In 2001, the Mandujanos were among the first in the area to integrate Global Positioning System (GPS) technology with their drip lines and tractor equipment. They also educated other farmers, who were skeptical about the new way of farming. “Back in the day, going from horses and mules to tractors was a huge change for farmers,” Junior says. “GPS was the next big step.”

Besides rain, local help is also scarce, especially in the hot summer months. “So we import a lot of labor,” Mando says. “Under the (U.S. Department of Labor) H-2A program, we bring in workers with guest visas from Mexico. The work is tough, but the pay is fair. We also house and supervise them. When they're done, they go back home.”

“Many of them have worked with us for five or 10 years,” adds Tony, who has slipped into the office and taken a seat at a third desk. On the couch, Bella and Morgan continue to snooze contentedly.

Famous Pecos Cantaloupes

From the start, the Mandujano family grew cantaloupes, but on a smaller scale than Pecos-area producers in adjoining Reeves County, where “Pecos” cantaloupes were famous for their unique aroma and sweet flesh. By the mid 1990s, though, high overhead had forced most farmers out of the cantaloupe business.

Enter the Mandujano brothers. Several years after partnering, they began growing cantaloupes on a commercial basis on their Pecos County farm. Since 2006, they have labeled their cantaloupes and watermelons with a “Pecos Fresh” logo — a Stetson hat set atop a red Texas.

Famous Pecos canteloupes

For more than 90 years, cantaloupes from Pecos, Texas, have been popular for their sweet flavor, which comes largely from the area's potassium-rich soil. Beto, left, and Mando Mandujano inspect a field of cantaloupes on their farm.

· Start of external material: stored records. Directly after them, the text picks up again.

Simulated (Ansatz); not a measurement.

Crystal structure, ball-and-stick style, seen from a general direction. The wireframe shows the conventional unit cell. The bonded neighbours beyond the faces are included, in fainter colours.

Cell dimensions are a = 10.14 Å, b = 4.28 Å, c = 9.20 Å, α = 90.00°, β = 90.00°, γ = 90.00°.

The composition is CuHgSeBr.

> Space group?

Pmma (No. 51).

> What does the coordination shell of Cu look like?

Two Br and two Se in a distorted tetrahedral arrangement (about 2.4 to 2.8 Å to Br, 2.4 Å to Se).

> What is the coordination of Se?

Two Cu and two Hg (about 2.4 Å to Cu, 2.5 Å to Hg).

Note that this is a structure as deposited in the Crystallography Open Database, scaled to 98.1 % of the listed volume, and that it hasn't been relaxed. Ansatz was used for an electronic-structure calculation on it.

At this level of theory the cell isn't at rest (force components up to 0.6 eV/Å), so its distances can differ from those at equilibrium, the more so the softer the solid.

“Cantaloupes grow best in hot dry climates and in alkaline soils that are high in potassium,” Mando says. “Whenever all that comes together, like it does on our land, that’s what makes a Pecos cantaloupe so sweet.”

Expanding with Farm Credit Help

Earlier this year, the Mandujano brothers bought a 2,500-acre dairy farm, which they financed with Capital Farm Credit in Alpine, Texas. They plan to lease the dairy and grow mostly cotton and hay on the land.

“We needed more room to expand,” Mando says. “We're glad Capital was able to work with us, and we're looking forward to doing more business with them. Their rates are very competitive, and their dividends are attractive, too.”

The loan is the brothers' first with Capital Farm Credit. “We are so excited to have the Mandujanos as customers,” Loan Officer Ashley Wood says. “They are truly one of the best producers in our area. Most impressive is the fact that they've built their company themselves, literally from the ground up.”

Brotherly Love

Beto has just arrived. On cue, the Chihuahuas wake up, jump off the couch and hurry out the door he’s holding open. Beto prefers that they stay outside, which leads to a final question: How do the Mandujano brothers get along?

“It’s not easy!” Mando replies, laughing. “In fact, it’s very challenging, but we work through issues. We're like a husband and wife. We'll argue about the small stuff, but on major decisions, we come to a consensus quickly.

“We all have goals, and they're similar,” he adds. “We're taking different roads to get there, but we're all going the same direction. If for some reason we ever do go our separate ways, I'm sure we'll go in similar ways, because we all have a strong love for the land and farming.”

Sheryl Smith-Rodgers

Pumpkin Patch Attracts 2,000 Visitors

Kids across West Texas look forward every October to the Pumpkin Patch at the Mandujano Brothers farm. By car or bus, they come to pick a pumpkin, listen to stories and scramble through a hay bale maze.

The annual event started on a whim.

“About seven years ago, Mando and I grew so many pumpkins that we couldn't get rid of them,” Beto says. “So I called our area schools and asked if they'd like to bring their students out. A few days later, we couldn't believe it when we saw four buses drive up, then five or six more!”

In time, their annual Pumpkin Patch attracted so many kids that the two brothers couldn't keep up with scheduling busloads. So Beto’s wife, Veronica, who taught school before becoming a stay-at-home mom, took over the popular event. Under her direction, the Pumpkin Patch has since expanded to three “family Saturdays” in October.

This fall, more than 2,000 school children and families from as far away as Presidio, on the Texas-Mexico border, were expected to visit the Mandujanos' 120 acres of pumpkins.